There are many things that I know little about: Surfing and sharks are two topics I concede I know absolutely nothing about. Well, almost nothing. I know that wind direction is the second biggest determining factor of whether surf is surfable (sic). Offshore wind blows from the land to the ocean and it sweeps the face of the wave as it forms, creating a clean surface down which a surfer chooses to plummet to his/her imminent death. Onshore winds blow waves out from the back and make them scrappy and difficult to ride.
I tried surfing once and found it to be a very unsociable pursuit where your fellow surfers regale in fits of laughter as grommets and skegs (do they still use this term?), alike, flounder in the white-wash. Drop-in on a serious board rider and you are liable to be picking fibre-glass shards out of you cranium for the term of your natural life. Encouragement, development and support are nouns and verbs not common to the vocab of a true surfer.
Sharks? Make no mistake; I am very scared of sharks. How is the irony? I spent three years studying one of the world's most venomous snakes on Carnac Island and the most terrifying part of each day was swimming from the boat to the shore. I felt like shark bait and that 30 m swim felt like the Cottesloe to Rottnest Island Channel Swim. I fear them because they are masters of an environment that feels completely foreign to me: the water. While my head is above the water, below the surface I am certain they are stalking me.

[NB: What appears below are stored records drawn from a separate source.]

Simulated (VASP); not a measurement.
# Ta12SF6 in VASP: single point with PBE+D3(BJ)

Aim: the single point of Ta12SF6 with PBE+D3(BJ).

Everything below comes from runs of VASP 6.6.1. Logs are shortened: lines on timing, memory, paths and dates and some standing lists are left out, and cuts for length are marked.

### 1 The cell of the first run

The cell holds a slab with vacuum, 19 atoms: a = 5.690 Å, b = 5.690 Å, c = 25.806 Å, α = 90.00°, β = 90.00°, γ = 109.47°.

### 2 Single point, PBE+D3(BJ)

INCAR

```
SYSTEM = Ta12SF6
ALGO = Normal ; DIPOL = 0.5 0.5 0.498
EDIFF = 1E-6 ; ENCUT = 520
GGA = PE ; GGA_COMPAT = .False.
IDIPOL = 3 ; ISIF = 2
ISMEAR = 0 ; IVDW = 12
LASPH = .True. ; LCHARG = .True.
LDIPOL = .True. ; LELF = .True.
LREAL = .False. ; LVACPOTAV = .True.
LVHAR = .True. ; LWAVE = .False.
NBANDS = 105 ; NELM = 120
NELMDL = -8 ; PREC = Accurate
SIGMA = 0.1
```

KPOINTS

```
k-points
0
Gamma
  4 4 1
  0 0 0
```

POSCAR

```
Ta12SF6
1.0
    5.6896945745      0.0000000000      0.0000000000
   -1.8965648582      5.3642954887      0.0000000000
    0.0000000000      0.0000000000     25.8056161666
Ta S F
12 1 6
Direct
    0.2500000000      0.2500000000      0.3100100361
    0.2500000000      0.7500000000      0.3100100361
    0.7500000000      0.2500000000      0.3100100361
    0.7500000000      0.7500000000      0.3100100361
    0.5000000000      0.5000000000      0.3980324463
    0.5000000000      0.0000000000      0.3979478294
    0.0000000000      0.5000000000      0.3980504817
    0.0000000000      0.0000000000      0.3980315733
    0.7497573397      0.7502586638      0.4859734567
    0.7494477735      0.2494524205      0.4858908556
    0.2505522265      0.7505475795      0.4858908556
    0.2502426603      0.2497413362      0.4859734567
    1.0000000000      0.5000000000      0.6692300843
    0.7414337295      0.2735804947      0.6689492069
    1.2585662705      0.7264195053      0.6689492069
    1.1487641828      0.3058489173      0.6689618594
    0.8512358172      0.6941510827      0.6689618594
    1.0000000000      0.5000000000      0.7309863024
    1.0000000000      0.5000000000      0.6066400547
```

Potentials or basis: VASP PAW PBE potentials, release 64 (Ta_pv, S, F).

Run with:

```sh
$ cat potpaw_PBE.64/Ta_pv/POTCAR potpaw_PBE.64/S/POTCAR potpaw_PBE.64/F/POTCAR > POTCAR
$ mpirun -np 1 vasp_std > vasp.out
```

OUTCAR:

Sharks are phenomenal creatures; the oceans greatest super-predator and, despite my fear, I have massive respect for these animals. No matter how beautiful and inviting Australia's south-west oceans may be, I am more than happy to bare witness to its majesty from the safety of the beach.
But when I am standing on a viewing platform at Conspicuous Cliff, looking over an absolutely stunning southern ocean, awestruck by the offshore winds kicking up glassy barrels and spraying clouds of mist 30 ft in the air, I am left to wonder only one thing: Where have all the surfers gone? It is school holidays; it is the weekend; the conditions are ideal and there is not a single person in the water. Can you spot one? Where have all the surfers gone?
Has the fear of the Great White finally gotten the better of the iconic Aussie surf gods. If this is so, I am sorry for them: They are losing a part of themselves which is more important to them than any one of their five major senses. However, I am sure that they, like me, also have massive respect for the super predator and concede that the ocean belongs more to them than it does to us.